Files

vikingowl fbf3aab23c Revert "[test] add examples-check target with stubbed BIN and no-network validation for example scripts"

This reverts commit a26eade80b.

2025-08-12 06:00:07 +02:00

Development

This document describes how to build, test, and run PolyScribe locally, and how to work with models during development.

Prerequisites

Rust toolchain via rustup (recommended).
ffmpeg installed and on PATH.
For GPU builds: appropriate toolkits and libraries installed (CUDA/ROCm/Vulkan).

Rust toolchain

Dependency pinning

We pin whisper-rs (git dependency) to a known-good commit in Cargo.toml for reproducibility.
To bump it, resolve/test the desired commit locally, then run:
- cargo update -p whisper-rs --precise 135b60b85a15714862806b6ea9f76abec38156f1 Replace the SHA with the desired commit and update the rev in Cargo.toml accordingly.

Build

CPU-only (default):
- cargo build
- cargo test
Enable GPU features at build time:
- CUDA: cargo build --features gpu-cuda
- HIP: cargo build --features gpu-hip
- Vulkan: cargo build --features gpu-vulkan

Run locally

Development model directory defaults to ./models when built in debug mode.
You can override:
- POLYSCRIBE_MODELS_DIR=/path/to/models
- WHISPER_MODEL=/path/to/model.bin (forces a specific file)
Example run:
- cargo run -- -v -o output samples/example.mp3

Models during development

Interactive downloader:
- cargo run -- --download-models
Non-interactive update (checks sizes/hashes, downloads if missing):
- cargo run -- --update-models --no-interaction -q

Tests

Run all tests:
- cargo test
The test suite includes CLI-oriented integration tests and unit tests. Some tests simulate GPU detection using env vars (POLYSCRIBE_TEST_FORCE_*). Do not rely on these flags in production code.

Clippy

Run lint checks and treat warnings as errors:
- cargo clippy --all-targets -- -D warnings
Common warnings can often be fixed by simplifying code, removing unused imports, and following idiomatic patterns.

Code layout

src/lib.rs: core library surface and re-exports
- backend: runtime backend selection and transcription glue
- models: model discovery, manifest, download/update logic
src/main.rs: CLI parsing, I/O orchestration, logging, and workflows
tests/: integration tests

Adding a feature

Find the closest existing module (backend/models/main) and add a small, focused unit test.
Keep user-facing changes documented in README/docs and update CHANGELOG.md.
Prefer small functions with clear responsibilities; avoid exposing unnecessary items publicly.
Follow existing logging style (elog!/wlog!/ilog!/dlog!).

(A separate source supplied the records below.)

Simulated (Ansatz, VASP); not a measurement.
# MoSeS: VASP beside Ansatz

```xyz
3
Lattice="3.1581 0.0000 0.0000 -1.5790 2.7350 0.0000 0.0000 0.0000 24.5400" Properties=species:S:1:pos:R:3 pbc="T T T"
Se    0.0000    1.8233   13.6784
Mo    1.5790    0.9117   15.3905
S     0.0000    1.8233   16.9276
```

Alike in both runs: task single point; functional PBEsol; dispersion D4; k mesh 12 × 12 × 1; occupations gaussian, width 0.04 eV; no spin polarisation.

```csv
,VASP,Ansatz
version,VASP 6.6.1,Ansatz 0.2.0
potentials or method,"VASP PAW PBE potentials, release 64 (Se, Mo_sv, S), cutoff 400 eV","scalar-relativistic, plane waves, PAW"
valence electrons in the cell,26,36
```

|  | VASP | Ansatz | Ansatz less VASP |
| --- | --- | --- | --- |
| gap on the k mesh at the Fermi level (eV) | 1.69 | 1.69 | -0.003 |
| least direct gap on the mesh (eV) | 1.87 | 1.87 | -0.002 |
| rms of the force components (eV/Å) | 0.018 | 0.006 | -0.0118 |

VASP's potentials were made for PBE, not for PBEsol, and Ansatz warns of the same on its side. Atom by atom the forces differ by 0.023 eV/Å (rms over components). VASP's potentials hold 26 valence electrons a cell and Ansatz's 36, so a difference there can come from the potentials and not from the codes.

Running the model downloader

Interactive:
- cargo run -- --download-models
Non-interactive suggestions for CI:
- POLYSCRIBE_MODELS_DIR=$PWD/models
  cargo run -- --update-models --no-interaction -q

Env var examples for local testing

Use a local copy of models and a specific model file:
- export POLYSCRIBE_MODELS_DIR=$PWD/models
- export WHISPER_MODEL=$PWD/models/large-v3-turbo-q8_0.bin
Test manifests/offline copies are handled internally. For full offline runs, pre-populate models/ with the desired .bin files.